How Much Flux Passes Through a Square in a Non-Uniform Electric Field?

[justin15501]

Homework Statement

Consider an electric field E = 2x i - 3y j. The coordinate x and y are measured in meters and the electric field is in N/C. What is the magnitude of the flux of this field through a square whose corners are located at (x,y,z) = (0,2,0), (2,2,0), (2,2,2), (0,2,2)?

Homework Equations

Our proffesor gave us the answer of 24. He's been wrong before so I'm not sure. The choices are 6, 12, 24, 0, 48.

The Attempt at a Solution

https://gyazo.com/bb9e4506b7124f7704ab9e0393f6d7f8
I did this in math cad. I've never done double integrals and I need some help. Thanks!

 

[SammyS]

Homework Statement

Consider an electric field E = 2x i - 3y j. The coordinate x and y are measured in meters and the electric field is in N/C. What is the magnitude of the flux of this field through a square whose corners are located at (x,y,z) = (0,2,0), (2,2,0), (2,2,0), (0,2,2)?

Homework Equations

Our proffesor gave us the answer of 24. He's been wrong before so I'm not sure. The choices are 6, 12, 24, 0, 48.

The Attempt at a Solution

https://gyazo.com/bb9e4506b7124f7704ab9e0393f6d7f8
I did this in math cad. I've never done double integrals and I need some help. Thanks!

Here is your Math Cad image:

It looks like your square only has 3 corners. I suppose the missing corner is at (2,2,2).

What is the definition of flux? It should include a scalar product (dot product).

 

[justin15501]

Here is your Math Cad image:
View attachment 103440

It looks like your square only has 3 corners. I suppose the missing corner is at (2,2,2).

What is the definition of flux? It should include a scalar product (dot product).

I edited the original post. Sorry, I miss typed! It is at (2,2,2).
The definition of flux is the integral of electric field doted with area. What am I doing wrong in mathcad?

 

[SammyS]

I edited the original post. Sorry, I miss typed! It is at (2,2,2).
The definition of flux is the integral of electric field doted with area. What am I doing wrong in mathcad?
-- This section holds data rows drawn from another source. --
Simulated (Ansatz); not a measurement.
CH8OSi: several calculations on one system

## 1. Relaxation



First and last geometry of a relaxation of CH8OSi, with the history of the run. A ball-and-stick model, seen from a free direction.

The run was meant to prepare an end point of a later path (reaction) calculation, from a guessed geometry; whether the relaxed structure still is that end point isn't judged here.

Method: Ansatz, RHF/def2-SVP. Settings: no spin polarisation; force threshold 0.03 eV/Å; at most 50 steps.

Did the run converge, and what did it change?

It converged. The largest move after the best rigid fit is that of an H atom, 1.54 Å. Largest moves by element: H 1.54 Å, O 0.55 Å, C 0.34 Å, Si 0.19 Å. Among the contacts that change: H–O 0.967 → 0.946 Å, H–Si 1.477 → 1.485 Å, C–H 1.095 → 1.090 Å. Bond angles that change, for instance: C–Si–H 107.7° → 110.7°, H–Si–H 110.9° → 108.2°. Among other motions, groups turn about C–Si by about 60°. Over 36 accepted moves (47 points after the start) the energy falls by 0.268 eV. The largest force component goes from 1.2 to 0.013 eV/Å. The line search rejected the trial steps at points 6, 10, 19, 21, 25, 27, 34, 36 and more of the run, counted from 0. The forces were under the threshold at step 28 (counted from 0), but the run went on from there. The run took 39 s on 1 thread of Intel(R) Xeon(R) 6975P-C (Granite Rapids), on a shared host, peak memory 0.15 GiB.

What is the normal vector to the area ?

 

[justin15501]

What is the normal vector to the area ?

Would the normal vector be flux? I'm not sure.

 

[SammyS]

Would the normal vector be flux? I'm not sure.

No. You need a vector to associate with the area, so that you can take the dot product of that vector and the electric field.

The surface of the square is parallel to the x-z plane. What unit vector is normal to that square?

 

[justin15501]

No. You need a vector to associate with the area, so that you can take the dot product of that vector and the electric field.

The surface of the square is parallel to the x-z plane. What unit vector is normal to that square?

j? I'm not searching for someone to do the problem for me, but I'm pressed for time as we were given this extra credit assignment today, so if you could just solve this and explain the steps you took, I would really appreciate it. The only reason I am asking is because of my time constraint.

 

[justin15501]

I get that the flux goes through the j hat direction, so you take (3*2) = 6 and then multiply it by the area (2*2) and get 24. But my teacher wants us to solve this using a double integral in math cad for bonus points. I've never done double integrals so I just need an example or someone to do it and show me how..

 

[SammyS]

j? I'm not searching for someone to do the problem for me, but I'm pressed for time as we were given this extra credit assignment today,

so if you could just solve this and explain the steps you took, I would really appreciate it. The only reason I am asking is because of my time constraint.

That's a self contradictory statement.

It's against PF rules to provide you with a solution. The best we can do is to help you to solve this yourself.

I get that the flux goes through the j hat direction, so you take (3*2) = 6 and then multiply it by the area (2*2) and get 24. But my teacher wants us to solve this using a double integral in math cad for bonus points. I've never done double integrals so I just need an example or someone to do it and show me how..

How do you describe the area over which you integrate? ... in addition to being normal to $\ \hat{j}\$